Last week, a federal appeals court ruled that a lower court judge had erred when she ordered the appointment of a third party, or special master, to review about 100 classified documents that investigators found when they searched his Florida home in August.
The former president’s legal team previously argued that they needed an outside expert to decide whether any of documents found at Mar-a-Lago could be privileged. They had until Thursday to appeal the decision to the Supreme Court.
On Thursday afternoon, the US 11th Circuit Court of Appeals issued the mandate that puts its ruling into effect, meaning the time period Trump had been given to seek an order pausing the ruling has expired.

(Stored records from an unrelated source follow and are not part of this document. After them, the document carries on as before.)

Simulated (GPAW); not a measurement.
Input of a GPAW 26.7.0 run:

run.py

The Trump team’s decision not to appeal would mark the end of a monthslong legal battle over whether the review should take place and will allow the Justice Department to push forward in their investigation into Trump’s retention of classified documents.
Trump has not fared well as of late at the Supreme Court, even though it includes three of his nominees.
Last month for example, the court cleared the way for the Internal Revenue Service to release Trump’s tax returns to a Democratic-led House committee. There were no noted dissents to the order. The court in October declined to intervene in a separate dispute over the documents marked classified that were seized at his Florida estate.
Trump, meanwhile, recently called for the termination of the Constitution to overturn the 2020 election and reinstate him to power in a social media post.
Thursday’s decision comes after the 11th US Circuit Court of Appeals issued a blistering opinion favoring the Biden Justice Department and reversed US District Judge Aileen Cannon’s order that called for a “special master” to determine which documents should be off-limits to the investigators. The three-judge panel had said Cannon, an appointee of Trump’s, should not have intervened in the first place.
“The law is clear,” the appeals court wrote. “We cannot write a rule that allows any subject of a search warrant to block government investigations after the execution of the warrant. Nor can we write a rule that allows only former presidents to do so.”
With the 11th Circuit issuing its mandate on Thursday afternoon, the case now travels back to Cannon, who has been instructed by the appeals court to dismiss Trump’s lawsuit.
The 11th Circuit’s opinion – which was issued jointly by the three-judge panel made up of Republican nominees, including two of Trump’s – dismantled Trump’s arguments for why a special master was necessary. The court said that only in extraordinary circumstances should courts intervene in Justice Department investigations that are still in their early stages, and that standard had not been met.
“This restraint guards against needless judicial intrusion into the course of criminal investigations – a sphere of power committed to the executive branch,” the court wrote.
The appeals court said that its new ruling would take effect Thursday unless a party in the case successfully sought an order – known as a stay – pausing the ruling from going into effect while it is appealed.
The appeals court opinion was a stinging rebuke of how Cannon inserted herself into the dispute. In addition to reversing the order, the appeals court instructed her to dismiss the entire case.
The appeals court took aim at the idea, hinted at in her order appointing the special master, that Trump deserves special treatment because he is a former president.
“It is indeed extraordinary for a warrant to be executed at the home of a former president – but not in a way that affects our legal analysis or otherwise gives the judiciary license to interfere in an ongoing investigation,” the court said.
To create that “special exception,” the 11th Circuit wrote, “would defy our Nation’s foundational principle that our law applies ‘to all, without regard to numbers, wealth, or rank.’”
Trump had sought the special master in the weeks after the August search, securing the court order from Cannon. Judge Raymond Dearie, a senior judge who sits in Brooklyn, had been tasked by Cannon with leading the review of the thousands of documents that remained.
During oral arguments in the 11th Circuit case, Trump’s attorney James Trusty said that only about 900 of those documents were in dispute. Trump’s legal team contends the documents are his personal records or privileged and should be kept outside the scope of the investigation.
Lawyers for the Justice Department argued that the special master process stood to drag out for several weeks, if not months, impeding the probe into the documents. Prosecutors said that without access to the other documents, they could not question witnesses about the materials that had been found intermixed with classified records at Mar-a-Lago.
The Justice Department effort is now being led by special counsel Jack Smith, who was appointed last week to helm that probe and another investigation into efforts to reverse Trump’s 2020 election loss that could implicate the former president and current 2024 White House candidate.
This story has been updated with additional details.